From the winner of ONS Research Excellence Awards 2024 - Impact of Analysis Award
This talk will draw on findings from an ADR UK Fellowship project that explored the intersections between care experience (i.e. having been in foster care, children’s home and/or kinship care) and youth justice involvement in England, among other intersectional factors. Using linked administrative datasets from the Ministry of Justice and Department for Education, the talk will demonstrate that care-experienced girls are particularly likely to have youth justice involvement compared to girls who have not been in care, and that the gap in youth justice involvement between girls and boys is narrower for those with care experience. Taking a critical perspective, this paper will reflect on the potential for administrative data to challenge such injustices and effect real change.

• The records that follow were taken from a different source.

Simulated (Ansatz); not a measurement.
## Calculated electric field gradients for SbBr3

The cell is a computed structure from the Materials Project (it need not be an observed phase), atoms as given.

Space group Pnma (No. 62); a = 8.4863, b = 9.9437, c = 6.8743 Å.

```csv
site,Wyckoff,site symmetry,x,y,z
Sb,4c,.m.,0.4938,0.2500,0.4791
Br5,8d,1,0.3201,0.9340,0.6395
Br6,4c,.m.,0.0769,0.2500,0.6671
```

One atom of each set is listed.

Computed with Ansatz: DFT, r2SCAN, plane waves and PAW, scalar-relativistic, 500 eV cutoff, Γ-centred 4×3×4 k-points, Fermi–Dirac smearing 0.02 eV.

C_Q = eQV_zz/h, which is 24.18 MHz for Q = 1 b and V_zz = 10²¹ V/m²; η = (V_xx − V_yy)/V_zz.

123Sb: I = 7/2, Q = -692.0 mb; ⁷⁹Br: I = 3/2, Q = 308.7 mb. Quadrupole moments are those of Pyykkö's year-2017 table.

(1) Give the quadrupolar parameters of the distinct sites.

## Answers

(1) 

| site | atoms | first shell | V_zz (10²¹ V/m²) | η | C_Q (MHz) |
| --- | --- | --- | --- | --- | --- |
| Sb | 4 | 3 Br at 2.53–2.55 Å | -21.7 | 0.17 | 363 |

Read the highlighted publication on the ADR UK website to learn more here.
Meet the presenters.
Dr Katie Hunter, Manchester Metropolitan University
Katie is a Lecturer in Criminology at Manchester Metropolitan University. A former ADR UK Research Fellow, Katie used newly linked administrative data from the Ministry of Justice and Department for Education to explore the relationship between having been in care (i.e. foster care, children’s homes and/or kinship care) and youth justice involvement, and how this intersects with other factors such as ethnicity and gender. Katie is broadly interested in the processes of criminalisation and how this impacts various groups.
Dr Claire Fitzpatrick, Lancaster University
Claire is a Reader in Criminology at Lancaster University. Her research explores the criminalisation of children in care; gendered pathways between care and custody; and injustice at the intersection of welfare and punishment systems. Claire previously led the Nuffield Foundation-funded Disrupting the Routes between Care and Custody study.